Making the decision to attend college is easy compared to deciding what major to study while there.

Choosing a professional field to go into after graduation can be even more difficult.

Luckily, Jacksonville State University’s Office of Career Services is here to assist students make the most of their college careers.

Lola Johnston, a Career Specialist and Cooperative Education Coordinator, calls the Office of Career Services the “best-kept secret on campus.”

Johnston administers career assessments—free three-step programs that evaluate a student’s interests and predict what field of study they’d like to pursue during their time at JSU.

First, a student takes three assessments gauging his interests and personality type. During a second appointment, Johnston or the Director of Career Services, Rebecca Turner, interpret the student’s results.

The results are printed out and bound as a 40-50 page booklet.

The third appointment is a follow-up, and Turner says that by this time, “The student has a better understanding of what he or she wants to study.”

Turner says that career assessments are one of the most popular services that her office offers to students, but they aren’t the only thing Career Services assists with.

“We try to help the students from the time they get into JSU through their college career and after they graduate,” says Turner.

Her office posts links to information about internships, cooperative education programs and jobs to JSU’s website, allowing students to search and apply for them at any time.

“We help students search for those opportunities. We don’t place or appoint them to those positions, but we let them know, ‘Hey, this is what’s available and this is what you qualify for,’” says Turner.

Career Services’ website says that an internship is “typically one-time work or service experiences related to a student’s major or career goal.”

It involves the student working under the supervision of professionals already in their field, and may or may not be paid.

Cooperative education programs, or co-ops, allow a student to gain on-the-job experience by alternating between going to class and working in their field.

According to Turner, students need to consider internships and co-ops at least by their third semester in college.

“The truth is, employers want people with experience, and I’m a big believer in working while you’re in school.”

Career Services also organizes career fairs for the fall and spring semesters. Employers are invited to JSU to set up booths and recruit students, who bring their resumes and collect business cards.

Honda Manufacturing, Walmart and Enterprise Rent-a-Car are just a few of the businesses that routinely hire JSU students with majors in Technology, Engineering and Business.

JSU’s College of Education has a reputation as “a very strong program”; local school systems are “aware that we are a teacher college,” says Turner.

Last spring, Career Services held its first reverse education fair, an opportunity for education majors to showcase their teaching abilities to school systems and educators in the region.

The future teachers JSU educates built booths to demonstrate their skills—one Elementary Education major decorated hers with alphabet building blocks.

A Recreational Leadership major brought his kayak and set up a tent to make his area look like the outdoors.

“We’ve always had an education fair in the spring,” says Turner, “but the reverse education fair was new and we’re going to stick with it. It was a success.”

Success is the Office of Career Services’ goal for JSU students, and a new mentor program that connects current students with alumni furthers that goal.

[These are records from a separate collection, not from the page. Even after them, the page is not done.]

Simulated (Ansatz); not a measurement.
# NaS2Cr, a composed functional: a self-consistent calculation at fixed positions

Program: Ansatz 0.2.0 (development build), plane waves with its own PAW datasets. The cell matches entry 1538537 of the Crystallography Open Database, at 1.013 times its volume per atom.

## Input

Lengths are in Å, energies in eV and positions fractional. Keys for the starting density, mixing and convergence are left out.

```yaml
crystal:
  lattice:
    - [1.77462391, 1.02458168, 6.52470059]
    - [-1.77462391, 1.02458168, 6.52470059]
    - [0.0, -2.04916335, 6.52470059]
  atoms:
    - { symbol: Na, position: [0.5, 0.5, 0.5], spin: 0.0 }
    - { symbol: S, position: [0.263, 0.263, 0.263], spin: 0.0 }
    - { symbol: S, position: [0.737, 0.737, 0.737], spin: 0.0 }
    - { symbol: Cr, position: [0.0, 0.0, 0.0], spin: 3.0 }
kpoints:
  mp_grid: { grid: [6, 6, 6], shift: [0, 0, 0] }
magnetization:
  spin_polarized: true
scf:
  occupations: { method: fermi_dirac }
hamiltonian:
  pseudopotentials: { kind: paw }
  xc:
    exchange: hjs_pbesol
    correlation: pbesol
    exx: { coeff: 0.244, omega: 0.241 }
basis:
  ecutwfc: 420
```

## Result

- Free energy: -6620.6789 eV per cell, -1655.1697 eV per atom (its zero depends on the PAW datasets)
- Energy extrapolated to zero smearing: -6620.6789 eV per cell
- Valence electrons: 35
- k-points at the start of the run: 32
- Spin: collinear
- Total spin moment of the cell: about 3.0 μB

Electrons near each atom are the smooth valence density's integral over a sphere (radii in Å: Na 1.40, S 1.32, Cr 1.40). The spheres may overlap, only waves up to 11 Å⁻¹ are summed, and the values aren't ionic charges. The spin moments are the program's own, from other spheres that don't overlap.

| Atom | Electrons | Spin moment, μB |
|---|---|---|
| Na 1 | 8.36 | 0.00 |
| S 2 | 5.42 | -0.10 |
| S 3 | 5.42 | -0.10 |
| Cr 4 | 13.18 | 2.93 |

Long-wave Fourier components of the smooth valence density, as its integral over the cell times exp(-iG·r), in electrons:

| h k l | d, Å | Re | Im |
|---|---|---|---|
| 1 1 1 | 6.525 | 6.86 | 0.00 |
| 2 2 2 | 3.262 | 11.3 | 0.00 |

While the program has been “under-marketed” by her office, Turner hopes that new students will take advantage of the opportunity to learn from someone who has been in their situation.

“They are willing to give back,” she says, “especially when it comes to guidance.”

Above all, she stresses that it’s important for students to get involved with her office early.

“There’s nothing worse than a senior coming into your office, saying that they want to work on their resume and they have nothing to put on it except for their education and what they did in high school,” she said.